Dear friends,
Back in the 1970s, when I was in my twenties, a quiet poem was making loud waves. Desiderata, it was called. Latin for "things desired." You couldn’t walk through a college dorm or a commune without seeing it tacked to a wall or passed around in soft, worn copies. We called it the Hippy Bible. Not in jest, but in reverence. It felt like truth distilled—something that didn't shout but soothed, something that didn’t tell you who to be but gently reminded you how to be.
Today, oddly, Desiderata is not forgotten—it's more like it's unknown. Yet I would argue: there has rarely been a time when we’ve needed it more.
The poem opens, “Go placidly amid the noise and haste,” and already you feel the invitation to step out of the frenzy. Sound familiar? Scroll through the news, stand in a checkout line, or open a social media app. Noise and haste are our new normal. Max Ehrmann, who penned those words around 1927, was not trying to make a hit poem. He was an attorney-turned-poet, quietly writing in Terre Haute, Indiana, reflecting on how to live in integrity with oneself and others.

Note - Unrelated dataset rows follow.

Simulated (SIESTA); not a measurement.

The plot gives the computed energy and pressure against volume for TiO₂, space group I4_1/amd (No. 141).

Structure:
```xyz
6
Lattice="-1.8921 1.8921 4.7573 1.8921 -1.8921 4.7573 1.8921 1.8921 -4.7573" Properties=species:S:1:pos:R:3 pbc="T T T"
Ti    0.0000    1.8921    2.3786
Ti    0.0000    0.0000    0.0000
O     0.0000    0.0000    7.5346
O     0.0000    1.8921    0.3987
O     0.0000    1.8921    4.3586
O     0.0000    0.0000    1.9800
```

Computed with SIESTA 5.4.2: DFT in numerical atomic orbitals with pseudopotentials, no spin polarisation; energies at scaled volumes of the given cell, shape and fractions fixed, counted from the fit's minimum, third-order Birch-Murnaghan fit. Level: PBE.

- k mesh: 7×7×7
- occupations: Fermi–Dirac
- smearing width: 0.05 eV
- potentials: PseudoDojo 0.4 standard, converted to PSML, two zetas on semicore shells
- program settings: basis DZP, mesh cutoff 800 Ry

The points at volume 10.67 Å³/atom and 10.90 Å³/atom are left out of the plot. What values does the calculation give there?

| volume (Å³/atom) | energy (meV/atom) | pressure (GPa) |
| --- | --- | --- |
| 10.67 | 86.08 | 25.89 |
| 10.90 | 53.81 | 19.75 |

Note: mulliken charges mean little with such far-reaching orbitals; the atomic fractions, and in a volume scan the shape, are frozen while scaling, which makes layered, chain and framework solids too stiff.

There’s something almost Taoist about Ehrmann’s work. He prized simplicity, nature, kindness. He did not preach. He observed. His lesser-known poems—I Go My Way, Love and Faith—are soft declarations of a soul refusing to be swept up in the madness of material ambition. He reminds us that peace isn’t somewhere we arrive; it’s how we travel.
I still hand out a printed copy of Desiderata to every student at the end of class. It feels like passing on a candle, something quietly illuminating. Some take it home and frame it. Others tuck it into a journal or leave it on the fridge. But every once in a while, someone tells me it helped them through a hard week, a hard year, or just a hard Tuesday. And I think: yes, this is why it still matters.
Recently, I came across an excerpt from one of Ehrmann’s other poems, and to my own surprise, I realized I had never truly explored the rest of his work. Like many, I had let Desiderata stand alone, unaware of the quiet treasures nestled in the folds of his lesser-known writings. What I discovered moved me deeply. There is a gentle radiance to his voice—soft-spoken truths that seem to float just above the noise of modern life.
In I Go My Way, he writes: "All round is haste, confusion, noise. For power and wealth men stretch the day From dawn till dusk. But quietly I go my way."
And in a piece titled Love and Faith:
"You are not poor if you love something, someone, humanity maybe, and have faith that you will somewhere, sometime, be satisfied, though you know not how."
Another gem, A Remedy Much Desired, offers this tender balm:
"Let us lay down this heavy load; And, side by side, far from the town, Drive on some lovely country road; And, wondering, watch the sun go down."
What a gift this sweet man has left us. His words are not for the history books alone—they are for us, now. For those navigating modern confusion with ancient hearts. For anyone longing for a bit of grace in the middle of their busy, beautiful, aching life.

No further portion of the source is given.